SSRF - Portswigger Lab Walk through | Shahul Hameed
What is SSRF?
Server-Side Request Forgery (SSRF) refers to an attack, wherein an attacker can send a crafted request from a vulnerable web application. SSRF is mainly used to target internal systems behind WAF (web application firewall), that are unreachable to an attacker from the external network. Additionally, it’s also possible for an attacker to mark SSRF, for accessing services from the same server that is listening on the loopback interface address called (127.0.0.1).

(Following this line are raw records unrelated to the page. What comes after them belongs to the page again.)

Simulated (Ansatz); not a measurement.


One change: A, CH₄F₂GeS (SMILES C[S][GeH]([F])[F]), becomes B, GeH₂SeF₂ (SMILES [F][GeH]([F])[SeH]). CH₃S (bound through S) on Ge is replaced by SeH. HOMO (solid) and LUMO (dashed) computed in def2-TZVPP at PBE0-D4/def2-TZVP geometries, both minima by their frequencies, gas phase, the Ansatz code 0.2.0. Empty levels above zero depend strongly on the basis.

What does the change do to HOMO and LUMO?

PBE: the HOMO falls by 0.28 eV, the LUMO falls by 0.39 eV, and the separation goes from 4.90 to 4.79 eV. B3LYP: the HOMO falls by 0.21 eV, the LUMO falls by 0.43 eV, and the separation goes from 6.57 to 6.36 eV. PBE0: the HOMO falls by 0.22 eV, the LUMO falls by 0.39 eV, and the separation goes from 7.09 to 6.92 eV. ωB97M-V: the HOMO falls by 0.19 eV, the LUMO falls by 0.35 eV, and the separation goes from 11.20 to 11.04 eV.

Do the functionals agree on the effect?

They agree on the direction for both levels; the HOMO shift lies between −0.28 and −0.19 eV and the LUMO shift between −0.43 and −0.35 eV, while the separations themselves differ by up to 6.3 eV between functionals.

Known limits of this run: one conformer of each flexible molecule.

Server Side Request Forgery (SSRF) occurs when a web application is making a request, where an attacker has full or partial control of the claim that is sent. A typical example is when an attacker can control all, or a part of the URL to which the web application makes a request to some third-party services. Here, I had captured the parameter of file= URL, and I’ve tried to perform this server-side forgery attack.
POC
Browse to
/admin
and observe that you can't directly access the admin page.We walk through overall the application request and responses using the burp suite tool.
We found a stockAPI variable with contains an external third-party URL encoded as shown in the below screenshot. Since we are trying to inject some other URLs, ports, or IP addresses (RCE & LFI ) into the value.
Here we receive an internal server error response for the given URL in the below screenshot.
We found some sensitive paths such as admin in the response.
We entered the path of admin along with reviewing the response and we successfully found the path to delete the user account as shown in the below screenshots.
Finally, We have successfully deleted the account as shown in the below screenshot.
- Generic error messages should be displayed to every client, as unhandled responses might end up revealing sensitive information or data leakage about the server when any other raw response or different parameter is used.
- URL schemes other than HTTP and HTTPS should be blacklisted. Instead, these two mentioned protocols should be whitelisted thereby blocking different schemes which are not in use like file:///, direct://, feed://, touch:// and FTP://, which might prove to be dangerous for SSRF.